Meanwhile, the entire toner is not charged to the negative polarity by the discharging, and part of the toner maintains its positive polarity. The positive polarity toner as is moved to the charging roller 11 by the potential difference between the charging roller 11 (−1500 V) and the surface potential (−800 V) of the drum 10 as shown in FIG. 6D. The toner T adhering to the charging roller 11 is moved to the position in abutment against the cleaning member 12 as the charging roller 11 rotates. The toner T moved to the vicinity of the cleaning member 12 is collected by the cleaning member 12 or uncollected and passed. At the time, the toner T is most easily collected at the upstream end H1 where the toner T adhering to the charging roller 11 enters the cleaning member 12 first, and the amount of collected toner T is reduced toward the downstream end H2 in the abutment region H. The toner T uncollected and passed through the cleaning member 12 is rubbed by the brush of the cleaning member 12 and charged to negative polarity and move again into the abutment region between the charging roller 11 and the drum 10. The toner T is further charged to negative polarity by the charging voltage in the vicinity of the abutment region between the charging roller 11 and the drum 10. The negative polarity toner T is moved from the charging roller 11 onto the drum 10 by the potential difference at the abutment part between the charging roller 11 and the drum 10 and again moved to the developing roller 25 as shown in FIGS. 6B and 6C. The toner still charged to positive polarity is again moved to the cleaning member 12 as the charging roller rotates. In this manner, the toner T on the charging roller 11 is gradually collected by the cleaning member 12 and accumulated.
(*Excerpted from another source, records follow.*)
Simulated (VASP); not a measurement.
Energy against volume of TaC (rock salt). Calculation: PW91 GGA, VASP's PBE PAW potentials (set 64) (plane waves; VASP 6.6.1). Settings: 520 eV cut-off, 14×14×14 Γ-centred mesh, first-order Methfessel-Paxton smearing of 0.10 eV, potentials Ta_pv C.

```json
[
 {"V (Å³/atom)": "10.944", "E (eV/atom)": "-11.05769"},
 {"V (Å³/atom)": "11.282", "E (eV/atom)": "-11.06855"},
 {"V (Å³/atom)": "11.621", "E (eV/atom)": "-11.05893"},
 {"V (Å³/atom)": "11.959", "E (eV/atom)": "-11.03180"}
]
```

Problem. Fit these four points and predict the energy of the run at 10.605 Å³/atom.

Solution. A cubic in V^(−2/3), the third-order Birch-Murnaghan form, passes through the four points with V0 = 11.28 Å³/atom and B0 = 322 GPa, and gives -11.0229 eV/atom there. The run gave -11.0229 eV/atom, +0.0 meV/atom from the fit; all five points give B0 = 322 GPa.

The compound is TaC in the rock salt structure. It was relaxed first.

Cleaning Operation by Cleaning Member 12

Now, cleaning operation for discharging the toner T collected by the cleaning member 12 will be described with reference to FIGS. 7A and 7B. FIG. 7A is a schematic view for illustrating the operation. During the cleaning operation by the cleaning member 12, the developing roller 25 and the drum 10 are parted so that the positive polarity fogging toner T is prevented from moving onto the drum 10. When the positive polarity fogging toner T stops moving onto the drum 10, the amount of the positive polarity toner T moving onto the charging roller 11 or entering into the cleaning member 12 is reduced. As the amount of the positive polarity toner T entering into the cleaning member 12 is reduced, the amount of toner stored in the cleaning member 12 is relatively larger than the amount of toner on the charging roller 11. The amount of collected toner is more than the amount of passing toner, the toner T moves from the cleaning member 12 onto the charging roller 11 so that a balance is re-established between the collected amount and the passing amount. This is because physical adhering force between the toner and the charging roller 11 is stronger than physical adhering force among toner particles, and once the surface of the charging roller 11 becomes clean, the toner more easily physically adheres to the charging roller 11.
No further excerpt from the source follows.